Kotlin Release news: Kotlin 1.2.60, Kotlin 1.3 M1, Kotlin Native 0.8

Some good news coming from Jetbrains, who have been tirelessly working on expanding and improving Kotlin and the tools provided with it. In this post I’ll provide an overview of the latest news.

Kotlin 1.2.60 Released

Kotlin 1.2.60 was released on august 1st, a bugfix and tooling release for Kotlin. The update focuses primarily on tooling support adding new features to the various plugins available for your favorite IDE’s.

Some of the features:

  • Adds optional expected annotations to multiplatform projects
  • Allows building multiplatform projects with IntelliJ IDEA
  • Introduces experimental kapt mode aimed to speed up Gradle builds
  • Adds new refactorings, inspections, and intentions to the IntelliJ IDEA plugin
  • Fixes a lot of known issues in the compiler and the IDE plugin and provides performance improvements

All-in-all a good set of new features which should make the decision of upgrading an easy one. For more information on what’s included in the package, have a look here: https://blog.jetbrains.com/kotlin/2018/08/kotlin-1-2-60-is-out/

Kotlin 1.3 Milestone 1

More good news: Kotlin version 1.3 has reached its first major milestone, which means a release should not be too far away. We can already check out and play around with the new features that will be officially released once Kotlin 1.3 hits GA status.

Some highlights:

  • Coroutines will be classified stable. As they are currently still marked experimental this could be a long-awaited release for those of you who have used coroutines in the wild but were struggling to sell the idea to those who do not yet trust experimental technology 😉
    You will need to make some changes to your existing coroutine code, which is highlighted in the link below.
  • We will also be able to capture the ‘when’  subject in a variable. This is a feature that was requested a lot and allows logic to flow more cleanly in a when statement:
    when(val status = executeRequest().status) {
        ACCEPTED -> println("Request successful")
        else -> println("Unexpected status: ${status.value()}")
  • @JvmField and @JvmStatic can now be used for fields in companion objects for interfaces;
  • Nested declaration in annotations classes are now allowed (as seen in the previous point, by allowing them in interfaces, they are also allowed in annotation classes);
  • Functional types can now have the maximum number of parameters — 255 –, a limit imposed by the JVM, as opposed to ‘just’ 22. An impressive feature, not sure if you want to push this particular limit, though…
  • API consistency improved with isNullOrEmpty and orEmpty extension functions, that are now consistently available for collections, maps and arrays;
  • Companion object for the Boolean type. Unlike for instance Int, Byte and Double, Boolean did not have a companion object. In release 1.3 it will have one with useful features, as highlighted in the link below.

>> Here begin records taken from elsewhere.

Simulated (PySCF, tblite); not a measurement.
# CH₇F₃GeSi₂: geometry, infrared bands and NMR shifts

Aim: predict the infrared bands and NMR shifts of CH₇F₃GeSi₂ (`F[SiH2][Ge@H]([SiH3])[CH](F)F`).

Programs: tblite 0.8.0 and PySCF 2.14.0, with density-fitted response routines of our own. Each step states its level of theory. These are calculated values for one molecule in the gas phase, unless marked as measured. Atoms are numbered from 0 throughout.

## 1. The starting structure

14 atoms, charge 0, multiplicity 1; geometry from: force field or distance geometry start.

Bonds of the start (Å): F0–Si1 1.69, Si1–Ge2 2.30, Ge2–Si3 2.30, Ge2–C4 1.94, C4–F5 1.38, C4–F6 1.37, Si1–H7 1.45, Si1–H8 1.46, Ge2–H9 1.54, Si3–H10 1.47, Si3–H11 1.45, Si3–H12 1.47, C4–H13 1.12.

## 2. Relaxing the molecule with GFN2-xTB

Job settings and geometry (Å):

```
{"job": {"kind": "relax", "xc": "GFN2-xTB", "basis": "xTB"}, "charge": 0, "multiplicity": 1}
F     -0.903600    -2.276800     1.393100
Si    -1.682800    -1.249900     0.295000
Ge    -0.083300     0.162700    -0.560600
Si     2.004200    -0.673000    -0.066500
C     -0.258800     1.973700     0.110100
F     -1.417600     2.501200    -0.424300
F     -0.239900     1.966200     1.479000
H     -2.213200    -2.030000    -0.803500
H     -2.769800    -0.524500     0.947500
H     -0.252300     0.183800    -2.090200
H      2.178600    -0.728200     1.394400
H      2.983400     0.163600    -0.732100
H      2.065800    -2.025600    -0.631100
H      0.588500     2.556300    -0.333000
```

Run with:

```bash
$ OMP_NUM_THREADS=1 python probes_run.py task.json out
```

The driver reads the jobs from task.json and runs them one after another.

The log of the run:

In addition to all this goodness, some experimental features have been added too:

  • Support for inlined classes;
  • Unsigned integer types for unsigned arithmetic;
  • Annotations marking experimental API’s and allowing opt-ins for them;

Lots of good stuff to get properly excited about — find more about the release and how to start using it here: https://blog.jetbrains.com/kotlin/2018/07/see-whats-coming-in-kotlin-1-3-m1/

Kotlin/Native 0.8

And finally, last but not least Kotlin/Native 0.8 has been released. Among the features:

  • safer concurrent programming
  • extending the stdlib functionality
  • better iOS development support

Read more about the release here: https://blog.jetbrains.com/kotlin/2018/07/kotlinnative-v0-8-released/

Have fun exploring these new releases, we are planning a (few) blogpost(s) on the new features introduced in the main Kotlin releases.